I was standing in their bathroom upstairs, the rain lightly tapping on the skylight overhead. “It doesn’t sound like real rain,” I thought. “At home, the rain sounds more deliberate. It sounds better.” I was fifteen-years-old and it was the first time I was away from home for more than a week. It was late afternoon and I was heading back to bed again. Growing tired of watching “When You’re Gone” by Bryan Adams featuring Mel C for the umpteenth time, I couldn’t switch from German MTV because my understanding of the language wasn’t good enough to watch other shows. I had strep throat again. So as most of my friends and the other students on our high school exchange were galavanting around the Rhineland, I was nursing a wounded ego, some homesickness, and a sore throat.
In no time at all, my stay was over and I was sitting on the couch at home in my family’s living room. Frankfurt felt like a lucid dream, a blip on my consciousness. Home continued on as if I had never left. And, once the jet lag had worn off and I had caught up on missed homework, it really felt as if I’d never gone. The implications of my trip to Europe were lasting in a vast and substantial way. One particular lesson was on non-permanence. Life events, especially those that happened away from my hometown, are finite. It is best to soak in each millisecond, allowing each imprint to emboss itself on my long-term memory before the experience is gone way too soon.

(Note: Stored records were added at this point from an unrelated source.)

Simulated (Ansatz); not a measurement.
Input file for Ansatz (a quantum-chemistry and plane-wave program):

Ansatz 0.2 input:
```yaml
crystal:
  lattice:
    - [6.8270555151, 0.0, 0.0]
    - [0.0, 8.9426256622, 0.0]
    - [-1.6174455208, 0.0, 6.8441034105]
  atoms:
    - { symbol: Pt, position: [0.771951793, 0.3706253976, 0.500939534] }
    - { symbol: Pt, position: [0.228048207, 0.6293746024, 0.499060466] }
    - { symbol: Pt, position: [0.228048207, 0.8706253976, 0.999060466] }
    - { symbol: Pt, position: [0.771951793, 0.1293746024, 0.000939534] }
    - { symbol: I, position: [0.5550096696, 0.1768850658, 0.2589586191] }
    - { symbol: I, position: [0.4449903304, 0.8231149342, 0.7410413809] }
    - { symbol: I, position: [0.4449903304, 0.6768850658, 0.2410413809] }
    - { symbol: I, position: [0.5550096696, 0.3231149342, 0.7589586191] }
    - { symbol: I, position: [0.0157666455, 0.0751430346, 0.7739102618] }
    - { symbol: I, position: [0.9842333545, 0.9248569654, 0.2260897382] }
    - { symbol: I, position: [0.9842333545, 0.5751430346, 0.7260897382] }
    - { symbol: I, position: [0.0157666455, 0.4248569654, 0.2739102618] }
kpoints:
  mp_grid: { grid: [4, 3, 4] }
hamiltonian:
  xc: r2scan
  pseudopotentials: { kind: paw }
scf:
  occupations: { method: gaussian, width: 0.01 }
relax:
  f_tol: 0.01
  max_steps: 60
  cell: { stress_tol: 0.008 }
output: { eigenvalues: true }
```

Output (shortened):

What’s funny about this particular life lesson for me is that how I use it is quite erroneously selective. I have deliberately savoured exciting life events I know will be short-lived. Subsequent trips to Europe, time spent with my husband’s and my family during our wedding, and throughout my children’s infancy and now, I try or have tried to slow down and capture moments before they slip away. In instances of uncertainty, I haven’t been as good about remembering the lessons from my time sick and homesick in Germany. When it’s come to leaving my home and a city that embodies everything I love for something other than travel, my desire to cower has superceded an attitude of positivity or optimism. I have moved from home twice. Both times, I have hoped and prayed to get out of it. The first time was for my work. I left knowing I would be coming home before the year’s end and yet I almost begged my boss to ensure my departure would be as imminent as possible. It took only a couple of weeks in my new province for my attitude to shift and for me to love every remaining minute of it. I was home seven months later and life resumed as it had after my first trip to Germany. It was business as usual.
More recently, my little family was in need of change. My soulmate of a city wasn’t fruitful and, as a result, we were looking for opportunity elsewhere. Well, my husband looked as I clenched in silent resistance. Before kids, when we began planning our life together, it became increasingly evident that the price of the mountains, ocean, and mild climate combined with less opportunity might force our migration. My husband referred frequently to where he grew up, citing its family-friendly nature and low cost of living. I bit my tongue. I had been there before and I wasn’t impressed. At age thirteen, I had fundraised myself into a trip to French Canada. Our first stop was the capital city. With baited breath, I made my way out to explore, only to find it was flat. Everything was flat. Adding to this impression was the overcast, sullen sky and desolate trees, their stark, bony frames seemingly reaching to the sky in the hopes their fertility would return. Having travelled from the west coast where the rain of winter had already been affirmatively eclipsed by jacketless days, sunshine, and verdant growth, our experience in Ottawa was nothing more than fine. We moved on to the rest of the trip and the rolling hills of Quebec, the waterfalls, the bodies of water, and the European-style architecture made me fall in love with the East. However, as is the case with many childhood impressions, my perception of Ottawa remained very much etched in my mind. I couldn’t tell anyone, though. After all, what kind of patriot doesn’t really like her capital city?
The lack of opportunity my family was faced with really forced my hand. When my husband started look for a better career, a job posting in Vancouver led to an incredible two-year contract in Ottawa. I needed to make it work, but had virtually no faith in myself. I remained stoic. What sort of wife would I be if I wasn’t congratulatory and supportive of my husband? What sort of person would I be if I insisted on staying in a city that didn’t actualize our potential and didn’t create a sound future? By the time we had moved, my protective tension and silence started to lessen. It took a couple of cries, not even those cathartic, let it all out cries. Nonetheless after a couple of cries, I was able to let go of what wasn’t and remember my earlier life lesson. Just as I became increasingly cognisant of how short our stay in our new home would be, the buds on the early signs of Spring had burst into lush, verdurous trees and wild flowers. The river and canal that run parallel to seemingly everywhere we go in our new city acts as a wonderful underscore to the uniqueness of the town’s beauty. Old architecture, museums highlighting my country’s mosaic-like history, and a new found appreciation for deciduous forests are reasons I am now falling in love with this city. The warmth and engaging nature of the parents just in the parks alone make this whole stint so much less lonely than I ever would have thought.